According to affected unions, more than 1,000 workers with Fisheries and Oceans Canada have received notices across the country that their jobs could be affected by pending cuts.
A spokesman for the department told CBC News in an email on Monday that only about 400 jobs are actually being eliminated. They declined to speak about Lee's case.
In 2010, Lee joined experts trying to contain the BP oil spill in the Gulf of Mexico and provided scientific and technical expertise in the spill response operations.
"Dr. Lee is a leading expert on the use of chemical dispersants to clean up oil spills," Fisheries and Oceans Canada wrote on its website.
"The oil spill response operations in the Gulf of Mexico have provided new insights for development of international guidelines on the use of chemical oil dispersants."
Now that Lee's position is disappearing, it's not clear whether he will continue to be in the federal government's employ.

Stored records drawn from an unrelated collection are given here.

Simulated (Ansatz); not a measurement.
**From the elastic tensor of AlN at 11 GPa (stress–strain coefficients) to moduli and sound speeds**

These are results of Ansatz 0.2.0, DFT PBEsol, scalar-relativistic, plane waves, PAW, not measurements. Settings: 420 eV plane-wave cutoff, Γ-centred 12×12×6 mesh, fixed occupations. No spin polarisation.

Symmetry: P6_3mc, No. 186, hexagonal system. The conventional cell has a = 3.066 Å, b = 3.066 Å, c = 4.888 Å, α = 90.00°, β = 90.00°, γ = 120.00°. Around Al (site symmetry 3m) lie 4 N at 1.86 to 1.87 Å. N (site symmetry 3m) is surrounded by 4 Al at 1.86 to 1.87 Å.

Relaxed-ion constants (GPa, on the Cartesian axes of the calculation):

"It's a huge deal. I think Canadians seriously need to wake up to the fact that this isn't simply about scientists or researchers losing their jobs, but it's about the fact that Canada — over the last half-century — has built up an extremely impressive scientific capacity to deal with all sorts of different forms of scientific research," said Hutchings.
"By cutting back and reducing and eliminating those positions, we are not only affecting those individuals but we are affecting us as a society and we are seriously affecting our government's ability to make wise decisions on our behalf."